MACEDON, N.Y. — Just before the July a decade ago when Neha Dhawan turned 11, her mother informed her, “You’re going to Hindu camp this summer.” Invoking her most age-appropriate tone, Neha emitted a diffident, “Oh, yeah?”
Growing up Indian-American in Shreveport, La., was already a conflicted proposition for Neha. As the daughter of two immigrant doctors, she dutifully went with her parents to a Hindu temple and sat through their favorite Bollywood movies. In the other half of her hyphenated life, she joined her middle school’s pep squad and rarely missed an episode of “Lizzie McGuire.”
Despite her ardor to assimilate, she felt acutely set apart. There were maybe two or three other Indian families in her neighborhood. Classmates routinely asked where she went to church. Worst of all, a pupil at Neha’s middle school produced a “hit list” of students who were supposed to be killed, among them several of Indian descent.
So the last thing that Neha wanted that summer of 2004 was to be even more identified as an Indian and a Hindu. This Hindu camp, she figured, had to be for newbies to America. Neha could just imagine them, the girls with nose rings and oily braids, the boys with too-tight jeans and Bata flip-flops. Totally corny.
She did the only thing she could think of doing. The night before leaving for camp, she pretended she had seen a ghost in her bedroom and let out a shriek to peel the paint off the wall. Her mother, detecting the subterfuge, said that maybe Neha was not grown-up enough for summer camp. Neha relented and flew off to upstate New York, to the Hindu Heritage Summer Camp just outside Rochester.
That summer, she says now with retrospection, changed her life. She loved doing morning yoga, her hair still cool and damp from the shower. She discovered a favorite bhajan, a Hindu devotional song. She spoke with her peers and their college-age counselors about dealing with stereotypes and racism. “I realized,” she said, “it’s O.K. to be proud of who you are.”

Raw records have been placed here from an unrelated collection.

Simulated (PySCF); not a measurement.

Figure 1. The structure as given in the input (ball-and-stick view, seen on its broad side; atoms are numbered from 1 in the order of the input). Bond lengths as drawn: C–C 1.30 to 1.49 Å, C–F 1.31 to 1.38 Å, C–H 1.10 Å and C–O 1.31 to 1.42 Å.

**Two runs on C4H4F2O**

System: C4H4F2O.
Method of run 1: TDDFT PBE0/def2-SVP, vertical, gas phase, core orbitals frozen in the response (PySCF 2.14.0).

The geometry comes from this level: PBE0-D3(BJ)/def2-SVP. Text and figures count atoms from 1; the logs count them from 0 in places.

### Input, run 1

On a late-July morning this summer, Ms. Dhawan stood in the camp cafeteria being serenaded on her birthday. At age 21, entering her senior year at Tulane, she is now the director of the Hindu Heritage Summer Camp, as well as the embodiment of its success in adapting the American tradition of summer camping for yet another immigrant stream.
From Y.M.C.A. camps through Catholic Youth camps through the Ramah camps of Conservative Judaism, there is a long, rich history of religious and ethnic groups using summer camps to strengthen the denominational and ancestral identity of young people in a polyglot nation with an enticingly secular popular culture.
The Indian immigrants who arrived in the last half-century are relatively recent and especially avid adopters. Shana Sippy, a professor of religion at Carleton College in Minnesota who has studied Hindu-American educational organizations, estimated that 135 such camps now exist. These range from overnight retreats to day camps to sleep-away programs like that of the Hindu Heritage Summer Camp.
A small portion of these camps, Professor Sippy noted, espouse the politics of Hindu nationalism — a potentially divisive premise, given the substantial presence of Muslims, Christians and Sikhs, as well as smaller religious minorities, in India. Most of the camps, though, aim to instill cultural knowledge and show children how to be confident in their Indian background and Hindu faith while feeling wholly part of the American mix.
“I have seen swamis playing games, throwing baseballs, eating ice cream sandwiches with the students and teaching them in very intimate and hands-on ways,” Professor Sippy wrote in an email. (A swami is a Hindu religious teacher.) “Time and again, parents and community leaders have recounted to me how the American conception of camp offers an opportunity for a cultural, religious and, in some cases, linguistic immersion with other American Hindu children. This is understood to be all the more important because within the dominant American and Christian culture, Hindus and Hinduism are often exoticized and maligned.”
Hindu Heritage Summer Camp’s approach is built around a set of hybrid rituals. That most dreaded staple of camp life, morning reveille, is blown on a conch shell in homage to Vishnu, the Hindu god often shown carrying such a shell. One recent morning, a breakfast of bagels and cream cheese was served to the soundtrack of club remixes of Hindu religious songs.
Between their wake-up call and the meal, the campers had assembled in a parking lot that included both a basketball court and a portrait of Lord Rama, another Hindu deity, made of colored rice grains. Gathered in a circle, about 150 children and counselors burst into “Rise and Shine,” an American Christian song about Noah’s Ark — a story that also happens to have a Hindu parallel in the myth of Manu, who helps to save humanity from a great flood.
The remainder of the camp day toggled between yoga, worship, drama, cricket, arts and crafts, classes on Hindu philosophy, and instruction in a folk dance from Gujarat called garba. After dinner, the campers re-enacted the Hindu festival of Holi, which observes the coming of spring, with an Indian-American version of color war.
Such programming attracted campers to fill all 200 slots over two two-week sessions this summer. Children came from as far as Texas and Florida in the United States, and from Belgium abroad. Several were the offspring of intermarried, interfaith families with African, Irish and Italian roots.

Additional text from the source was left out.